Twelfth Night: no surrender

“A lie gets halfway round the world before the truth even gets its pants on,” or something like that, as Mark Twain is supposed to have said, though if he did, it was hardly original. The attribution has circumnavigated the planet many times, without the correction ever catching up. But the falsehood can be proved. Jonathan Swift in the Examiner (1710): “Falsehood flies, and the truth comes limping after it.” That in itself gets us closer to Adam, but from Swift’s tone I would guess that he had found the proverb elsewhere. He (and Shakespeare, incidentally) liked to pick sayings off the street, like spilt farthings; save them and then, put them to good use. Often the genius is more editor than writer. (Alexander Pope almost specialized in this insight.)

And let me add, from my shallow reading of history, that the tortoise does not necessarily outrun the hare. Or when he does, no one is still watching.

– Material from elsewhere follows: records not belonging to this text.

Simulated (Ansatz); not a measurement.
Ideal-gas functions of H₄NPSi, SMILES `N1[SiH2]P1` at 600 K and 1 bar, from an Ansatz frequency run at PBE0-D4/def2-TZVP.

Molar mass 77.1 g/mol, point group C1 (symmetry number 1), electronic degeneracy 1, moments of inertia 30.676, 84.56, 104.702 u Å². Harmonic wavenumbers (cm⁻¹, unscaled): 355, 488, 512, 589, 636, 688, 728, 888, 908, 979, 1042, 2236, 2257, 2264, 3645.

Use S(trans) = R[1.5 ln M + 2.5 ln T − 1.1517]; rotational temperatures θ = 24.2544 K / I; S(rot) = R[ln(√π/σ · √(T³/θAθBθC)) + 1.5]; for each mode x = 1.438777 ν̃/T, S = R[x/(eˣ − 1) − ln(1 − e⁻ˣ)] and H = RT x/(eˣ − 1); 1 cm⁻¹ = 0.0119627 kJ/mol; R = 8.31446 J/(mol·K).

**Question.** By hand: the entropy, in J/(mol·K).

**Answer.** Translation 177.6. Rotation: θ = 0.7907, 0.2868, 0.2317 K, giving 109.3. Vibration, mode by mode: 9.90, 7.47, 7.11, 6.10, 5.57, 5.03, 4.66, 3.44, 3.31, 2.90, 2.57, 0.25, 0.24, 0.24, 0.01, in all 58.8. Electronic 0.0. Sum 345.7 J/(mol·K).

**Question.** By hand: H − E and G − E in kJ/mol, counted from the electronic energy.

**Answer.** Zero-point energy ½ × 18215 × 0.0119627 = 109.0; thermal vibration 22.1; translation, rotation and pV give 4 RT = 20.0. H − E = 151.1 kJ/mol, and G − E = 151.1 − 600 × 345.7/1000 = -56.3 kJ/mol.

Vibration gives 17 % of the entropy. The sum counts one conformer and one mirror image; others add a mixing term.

I think I wrote once, at dribbling length, about the Flat Earth. The joke there was, that no one believed the Earth to be flat — at least, no one with a modicum of education — through all the centuries until 1828. That was when Washington Irving’s quite fictional biography of Christopher Columbus was published. It has a scene wherein Catholic bigots challenge Columbus’s assumption that the world is spherical, claiming scriptural authority to refute him. But the sphericity of the Earth was never in question, when he was planning his voyages. Instead, the issue was, the Earth’s diameter. (Columbus miscalculated by assuming that Arabic miles were the same as Italian; among other little oversights. He knew the sphere was large; just not how large.)

In fact, scripture presents our planet as round, and Isaiah describes it hanging in space. Irving’s playful (and genuinely bigoted) account is thus double nonsense. But shameless Darwinists bought into the story, to smear opponents of their “progressive” (and unproveable) evolutionary theory; and ever since, the progressive types have been using the “Flat Earth” as a mud-ball. Meanwhile, American fundamentalists, not to be outdone, provided much-needed credibility to the slur, by buying into the Flat Earth themselves, and standing up for it courageously. (God bless them: fundamentalists can be coached to believe all sorts of things are in the Bible, that ain’t.)

Sometimes, in moments of desolation, and sometimes in moments of elation, I think of our world in the manner of Isaiah — but with lies buzzing round it like flies around a dung ball. You can’t kill them all. They’ll still be there after global cooling.

The piece I wrote today for the Thing (here), touches on this matter: of public stupidity and its relation to sin; of public beliefs that are bass ackwards; and ever promoted by the malign, for purposes they will never fully understand.

The truth is that there are many lies, and that they assemble themselves in buzzing constellations, that disperse then regather after the wind blows through. Till the world ends, they will never be permanently blown away. New generations of the grossly ignorant arise to replace the fallen; yet within each soul, falsehoods can be corrected only one at a time.

Listening to Rome today, one might easily form the (wrong) impression that the Church has given up on lie-swatting. It is as if she admits the task is hopeless; that she must now make her compromise with the falsehoods of this world, through the magic of “accompaniment” and “discernment.” But as Christ is her Founder, she is not entitled to do so: not with every living soul at stake, and every single one to be fought for.

In a world full of lies, long and always full of lies, it is the function of the Church to remind what the Truth is. And to do so even if the masses are indifferent, or mock her as they once mocked Christ. It is to shine the disinfecting Sun on sin and error. For us, the task is complementary. It is to seek that Truth, and to apply it.